Meeting Minutes (3/23/16)

Sorry for the late meeting minutes ... They were temporarily misplaced.

Announcements were made at the beginning of the meeting as follows:
  • We are having elections this week and specifically, we are looking for people to run for the positions of treasurer, secretary, and executive officer. If interested, e-mail Leah at with the position for which you are a running and a quick blurb about why you qualify for the position.
  • We have settled on using both proposed designs for our new t-shirts and if you'd like to know when those new shirts come in, please sign up for a t-shirt here
  •  We will be going on raptor surveys this Wednesday (3/30) but that is all filled up unless someone else can drive.
  • Beast Feast is HAPPENING next month (4/22). Please RSVP here for the discounted price of $5. Entry will cost $10 after 4/15. You are eligible for free entry if you make a donation of either game meat or a dish which can be entered into the beast feast competition. To make a donation, please sign up here and don't forget to RSVP as well. Spread the word and feel free to share these links with everyone. This is after all our fundraising event so the more, the merrier.
  • We re looking at a trapper education course sometime in April but unless more people are interested in Bowhunter Education, we will not be able to set up a course. Let us know what you're interested on this form.
After announcements, Shawn Cleveland did a presentation on his career and current research on snowshoe hares. Cleveland is an assistant professor at ESF's Ranger School and Vice President of New York's chapter of The Wildlife Society. 
Cleveland did his Master's work at the University of Montana with a focus on the wildland - urban interface (WUI) ecology. In WUIs, there are increasing opportunities for foraging at places like golf courses and mowed lawns. There's also a decreased predation risk in these areas because predators tend to avoid people. Cleveland's studies were done in the Grant Creek Reservation Area in Missoula, MT where the elk population growth is annually 10-12%. As the urban landscape became the elk's winter and summer range, the only cause of mortality became senescence. The aim of the study was to answer the following questions: "What are the indirect effects of hunting in the WUI?" and "Using GIS, can we identify migration corridors?" Implementing hunting was difficult due to home owner's associations not wanting elk being shot in backyards. With six hunters a week, only three elk were killed that year. Elk were collared  with GPS and VAF collars by the usage of corral traps, clover traps and helicopters to obtain GIS data.The results showed that hunting influenced elk movement towards the National Wildlife Federation land, movement of elk were slower 750 meters from houses, and GPS data did indicate strings of movement between the WUI and National Wildlife Federation land. This data was used to work against subdivisions like those present in the WUI and gave the suggestion that subdivisions be separated at least a mile apart for elk movement. 
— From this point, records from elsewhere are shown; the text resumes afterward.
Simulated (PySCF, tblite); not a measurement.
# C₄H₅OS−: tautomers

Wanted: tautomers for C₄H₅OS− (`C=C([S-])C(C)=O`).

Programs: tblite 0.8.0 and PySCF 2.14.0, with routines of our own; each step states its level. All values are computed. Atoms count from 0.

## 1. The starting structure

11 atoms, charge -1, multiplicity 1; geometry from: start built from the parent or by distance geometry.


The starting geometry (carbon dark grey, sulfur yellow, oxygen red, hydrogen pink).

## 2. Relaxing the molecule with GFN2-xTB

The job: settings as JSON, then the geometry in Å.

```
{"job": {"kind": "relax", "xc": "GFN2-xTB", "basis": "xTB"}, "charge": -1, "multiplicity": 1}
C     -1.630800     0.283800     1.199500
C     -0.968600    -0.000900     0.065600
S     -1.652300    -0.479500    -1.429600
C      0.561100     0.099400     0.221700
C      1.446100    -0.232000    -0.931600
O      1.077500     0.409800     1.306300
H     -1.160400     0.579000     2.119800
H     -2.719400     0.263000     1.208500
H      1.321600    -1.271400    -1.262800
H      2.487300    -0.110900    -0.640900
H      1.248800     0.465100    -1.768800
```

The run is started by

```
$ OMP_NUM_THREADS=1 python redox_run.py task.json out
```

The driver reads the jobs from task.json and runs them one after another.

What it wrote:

Cleveland's work on the elk study allowed him to get a job at the Ranger school. Here in NY, he is doing his Ph.D. work studying the impact of climate change on snowshoe hare. He continues to work with his Montana associates to further this work, just as he used NY data and connections to do his Master's work in Montana. The snowshoe hare range extends into NY and Montana in their southern most range. They prefer old growth and early successional forests, and molt twice per year. This molting is influenced only by photoperiod and has no plasticity meaning that the warming weather has not altered the molting process in any way. Snowshoe hares continue to turn white in winter despite it being maladaptive during years of little snowfall. This also applies to Fishers which have a similar range. The questions of this study are about the snowshoe hare population, distribution, occupancy of fisher range overlap, effect of forestry management, effect of parasites and "Can the snowshoe hare cope with a warming climate?" Immediate results showed that two deaths during the winter were caused by predators and two deaths in the winter associated with over 100 ticks on both individuals. More research will be done in the coming years.